Mark W. Cowin has served as Director of DWR since 2010 - and has worked at DWR since 1981. Cowin was re-appointed Director for the California Department of Water Resources by Governor Jerry Brown on April 13, 2012.
"As DWR Director, Mr. Cowin heads a Department that protects, conserves and manages the state's water supply, including operation of the California State Water Project," according to his biography, www.water.ca.gov/.... "The SWP is the largest state-run, multi-purpose water and power system in the United States. It provides a supplemental water source for more than 25 million Californians and about 750,000 acres of irrigated farmland and directly sustains over $400 billion of the state's economy."
Prior to his appointment as Director, Cowin served as Deputy Director of Integrated Water Management for DWR. His primary responsibilities included overseeing DWR's flood management and dam safety programs, implementing Integrated Regional Water Management, coordinating DWR's efforts related to climate change, and updating and implementing the California Water Plan.

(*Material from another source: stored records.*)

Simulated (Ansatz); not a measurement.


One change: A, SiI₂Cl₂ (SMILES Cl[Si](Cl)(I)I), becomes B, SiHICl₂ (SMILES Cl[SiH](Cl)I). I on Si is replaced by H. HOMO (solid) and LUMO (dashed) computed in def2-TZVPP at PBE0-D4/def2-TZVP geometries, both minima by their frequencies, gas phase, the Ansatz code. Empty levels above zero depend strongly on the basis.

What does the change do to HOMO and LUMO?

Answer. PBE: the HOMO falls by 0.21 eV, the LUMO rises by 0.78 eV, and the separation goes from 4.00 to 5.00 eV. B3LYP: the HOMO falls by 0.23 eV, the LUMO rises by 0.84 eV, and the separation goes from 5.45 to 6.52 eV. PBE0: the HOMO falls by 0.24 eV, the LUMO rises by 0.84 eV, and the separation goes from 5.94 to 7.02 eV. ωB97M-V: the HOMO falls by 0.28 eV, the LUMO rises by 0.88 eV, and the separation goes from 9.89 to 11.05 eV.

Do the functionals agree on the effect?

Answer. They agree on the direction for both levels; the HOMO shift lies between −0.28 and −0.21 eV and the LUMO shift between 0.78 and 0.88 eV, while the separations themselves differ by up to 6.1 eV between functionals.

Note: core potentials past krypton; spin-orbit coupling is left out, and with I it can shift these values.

In previous assignments, Cowin served for five years as Chief of DWR's Division of Planning and Local Assistance and was responsible for the state's strategic planning for water management and for providing technical and financial assistance for water management to local agencies and communities. Cowin also served as an Assistant Director for the CALFED Bay-Delta Program where he was responsible for the Bay-Delta Program's water management planning activities. He received a B.S. in Civil Engineering from Stanford University in 1980.
Carl A. Torgersen was appointed Chief Deputy Director of the California Department of Water Resources by Governor Jerry Brown. on November 25, 2015. Prior to assuming his current role, Torgersen was the Deputy Director of the State Water Project since 2012, according to his biography: www.water.ca.gov/...
He also served as Chief of the Division of Operations and Maintenance since 2006 where he supervised over 1,100 employees engaged in the operation of the SWP. Prior to becoming Division Chief, he served as Chief of the SWP Operations Control Office, responsible for the planning of water and power operations. Additionally, Torgersen held a prior assignment as Chief of the San Luis Field Division.
He began his career with DWR in 1981 as a Mechanical Engineer in what was then the Division of Design and Construction and has worked on a wide variety of projects including the expansion of Banks and Pearblossom Pumping Plants, the North Bay Aqueduct, and the Suisun Marsh Salinity Control Gates.
Torgersen earned a BS degree in Mechanical Engineering from California State University, Sacramento and is a Registered Mechanical Engineer.